Wednesday, June 20, 2007

Change in blog address

I just wanted to let you all know that I'm re-locating blog address's so I can use wordpress software to snazz up my blog and take advantage of some of their neat features that blogger unfortunately lacks. Check me out and bookmark me at

Dan Seals is running in 2008

Good news! Dan Seals, the Democratic candidate for U.S. Rep for the 10th District of Illinois, with whom I volunteered last summer, is challenging incumbent Mark Kirk again in 2008. He already has a primary opponent too: Jay Footlik, an advsier to the 2004 Kerry campaign. I would be wary of anyone who's reaching out to John Kerry for campaign advice, as Footlik has reportedly done.

Tuesday, June 19, 2007

Terms That Annoy Me

And now for the annoying term of the day:

"power couple"

Usage: describes a successful and often pretty obnoxious husband and wife team
("husband and wife team" is another phrase which I hate)

Power couple examples that prove this to be true: Mary Matalin and James Carville, Lynne and Dick Cheney, Angelina Jolie and Brad Pitt, Mei Xiang and Tian Tian

The term's high-intensity tenor is what gets me in particular. It's another one of those journalistic cliches that's often used in the context of politics or business to lend a snappy, knowing air to a piece.

Expressions in the power couple family: power lunch, business casual, power nap, heads down, suit up

The line blurs even more

Hillary Clinton's takeoff on the "Sopranos" finale, with special guest Bill and special reference to Chelsea is just about the blurriest that the line has been drawn between celebrity and politics--at least since Ronald Reagan got elected into public office. Just watching it, I felt like the Clintons were a television family that I had grown up with more than public officials. The jab at Bill's eating habits just puts it over the top.

Is it bad that,
(1) This stunt makes me like Hillary a little better?
(2) I've started to enjoy the Journey song after this and the Sopranos finale?

Yes, I think it is.

Sunday, June 17, 2007

Boost for journalism school

I'm two years late on unearthing this, but for my purposes, it's okay:

The leaders of five of the nation's most prominent journalism programs are joining in a three-year, $6 million effort to try to elevate the standing of journalism in academia and find ways to prepare journalists better.

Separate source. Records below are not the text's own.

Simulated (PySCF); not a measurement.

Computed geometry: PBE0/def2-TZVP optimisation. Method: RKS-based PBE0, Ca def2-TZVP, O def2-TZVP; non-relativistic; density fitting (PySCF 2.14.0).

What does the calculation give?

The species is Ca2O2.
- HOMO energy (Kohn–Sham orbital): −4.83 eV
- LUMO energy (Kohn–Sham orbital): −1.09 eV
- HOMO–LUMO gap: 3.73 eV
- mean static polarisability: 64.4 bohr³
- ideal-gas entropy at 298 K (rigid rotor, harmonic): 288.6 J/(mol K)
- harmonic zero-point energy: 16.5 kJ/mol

The unusual collaboration, which has been developing for three years, involves Nicholas Lemann, dean of the Graduate School of Journalism at Columbia University; Orville Schell, dean of the Graduate School of Journalism at the University of California, Berkeley; Loren Ghiglione, dean of the Medill School of Journalism at Northwestern University; Geoffrey Cowan, dean of the Annenberg School for Communication at the University of Southern California; and Alex S. Jones, director of the Joan Shorenstein Center on the Press, Politics and Public Policy at Harvard University.

Journalism school may be more useful than in the past, according to Berekley's dean:

While journalists have long debated the value of journalism schools, Mr. Schell, who did not attend journalism school, said he now thought such institutions were more vital than they might have been in the past.

"Things have changed substantially since we came up the journalistic food chain," he said. "As news cycles have gotten faster and more bottom-line driven, there has been less inclination and capacity in media outlets to train, mentor and guide upcoming generations."

I'll keep posting about my own investigation into journalism school. My first j-school visit is planned for the weekend of July 27th to Medill at Northwestern, my alma mater.

Friday, June 15, 2007

For the love of a non-scandal

Why oh why are blogs and news outlets implying that Barack Obama is guilty of something for which there is no evidence? In the next wave of "air of scandal" reporting that enjoyed such a following during the Clinton administration, Obama is being unfairly linked to a guy under federal investigation. Wonkette today links to Wizbang politics, which does this very thing, quoting a New York Times article which itself offers no evidence of wrongdoing on Obama's part but makes something out of Obama's connection with this guy Rezko anyway:

Mr. Obama says he never did any favors for Mr. Rezko, who raised about $150,000 for his campaigns over the years and was once one of the most powerful men in Illinois. There is no sign that Mr. Obama, who declined to be interviewed for this article, did anything improper.

Wizbang argues that "this presents a problem for Obama" because "[a]nything which clouds his pure-as-the-driven-snow image can damage his campaign, since he doesn't have a resume of experience to tout and depends upon that image." They are wrong. Rezko only presents a problem for Obama if blogs like Wizbang decide to talk it up. Obama has been proven guilty of nothing. It seems, as I have said before, that people love to knock down those who they see as perfect, or as Wizbang puts it "fresh face[d]." If Obama were an unabashed wheeler and dealer, I'm sure he wouldn't be getting this treatment. George W. Bush never did.

Wednesday, June 13, 2007

How do people afford this city?

In my new and unplanned blog series about how damn expensive life is, I explore D.C.'s cost-of-living and how increasingly unaffordable it is to live here on a non-profit or lower level government-worker's salary. I was reminded of this once again as I searched Craigslist for future housing options for the coming year. Considering that the once "cheap" and relatively well-located areas of the city like Columbia Heights are in the process of being uber-gentrified, it appears hope is lost for the automobile-lacking person who wants to live in a D.C. neighborhood that is in walking distance of a grocery store, Metro, and a few other commercial establishments that aren't liquor stores or Western Unions. The low-end of a 3 bedroom in Columbia Heights now appears to be 2800 per month or 933 per person, usually before utilities are added in.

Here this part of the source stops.